It flows from this that because airplanes are both made in volume and composed of components that don’t lend themselves to robotics or automation, small aircraft are basically bashed together with hand drills, hammers and rivet guns. End of story. Next topic.

Well, maybe not. Last month I was visiting Daher’s new facility in Pompano Beach to shoot a video on the TBM and spent most of the day with senior VP Nicolas Chabbert, whom I’ve known for close to 20 years from his days at Mooney. Chabbert is interested in the same things I am about airplane building, specifically production economics and marketing. When the conversation drifted around to the current market, which Daher describes as recovering, but not booming, I mentioned that the general economy isn’t doing too badly and neither is the stock market. We’re in period when a healthy Dow isn’t tracking higher airplane sales.

“Too macro,” Chabbert said, then hit with me his theory. TBMs are unique in that they tend to be owner flown for personal travel and are bought by wealthy individuals who don’t leverage them much. On a white board, he sketched out the Dow on a quarterly basis in series of bar graphs with different heights. He said there’s a sales opportunity for Daher right as a strong quarter peaks and a buyer has the money—or the confidence—if the company could just take an order and deliver, say, in a month, instead of three or more, as the case is now. If not longer. He describes this as the Ford Motor Co. sales model of fulfilling specific customer spec’d orders.

But how to deliver more quickly? That turned the conversation to Eclipse and its much touted automotive-style production system. For all the mistakes Eclipse made—and that’s plenty—at the bitter end, it had a unique aircraft production system. “They really could build an airplane in two weeks,” Chabbert says. Of course, it took an investment of over a billion dollars to get there. To be fair, most of that went to cert costs, but Eclipse still burned through a mountain of cash to build a factory that never quite jelled.

Surely these kinds of production economics couldn’t apply to Daher, which delivered 51 airplanes last year, at a value of about $189 million, according to GAMA. Not necessarily, Chabbert said. It depends on the required investment to bring online something like Eclipse’s friction stir welding apparatus. He’s the first executive who has said to me that such a thing might be worth a serious look. In my wildest Pollyannaish fevered state, if something like this came to pass, would it reduce the price of airplanes? Nope, said Chabbert. OK, how about improving profitability for the company. No, not that either. Then why do it? “Flexibility,” he said. There are incremental sales to be had in delivering to a potential buyer sooner rather than later. If that sold six airplanes a year that otherwise wouldn’t have been sold, that’s a decent uptick.

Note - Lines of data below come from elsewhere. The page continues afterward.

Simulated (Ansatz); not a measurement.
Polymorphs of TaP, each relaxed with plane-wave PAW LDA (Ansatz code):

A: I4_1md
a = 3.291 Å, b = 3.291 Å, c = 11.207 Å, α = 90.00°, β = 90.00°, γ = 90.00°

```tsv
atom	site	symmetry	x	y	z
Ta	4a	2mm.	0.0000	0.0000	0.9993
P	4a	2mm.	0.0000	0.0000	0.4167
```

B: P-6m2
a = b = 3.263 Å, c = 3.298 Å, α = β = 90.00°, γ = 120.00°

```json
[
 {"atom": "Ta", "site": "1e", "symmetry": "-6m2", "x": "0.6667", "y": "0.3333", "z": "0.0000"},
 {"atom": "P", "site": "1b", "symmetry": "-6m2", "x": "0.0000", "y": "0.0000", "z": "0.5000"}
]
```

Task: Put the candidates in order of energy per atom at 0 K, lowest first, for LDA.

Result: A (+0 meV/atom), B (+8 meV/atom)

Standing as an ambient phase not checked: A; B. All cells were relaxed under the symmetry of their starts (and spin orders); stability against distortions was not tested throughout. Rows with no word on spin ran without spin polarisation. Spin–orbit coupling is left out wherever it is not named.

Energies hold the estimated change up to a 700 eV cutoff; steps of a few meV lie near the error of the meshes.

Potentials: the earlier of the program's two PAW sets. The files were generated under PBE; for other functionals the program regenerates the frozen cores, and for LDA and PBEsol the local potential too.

Flexibility is the ubiquitous buzzword in modern manufacturing. Everywhere I go, companies that make things are investing in equipment that’s flexibly capable of making not so much a large number of parts as a smaller number of a larger variety of parts. (For an example of this, see the tour of the Lycoming factory I shot last winter.)

My conversation with Nicolas was the first time I’ve heard flexible manufacturing applied to entire airframes in quite this way. I don’t know if it can work or not, but it’s interesting to contemplate. It causes me to at least recalibrate my personal conventional wisdom, which turns out to be not that wise most of the time. That’s why I ask other people about this stuff.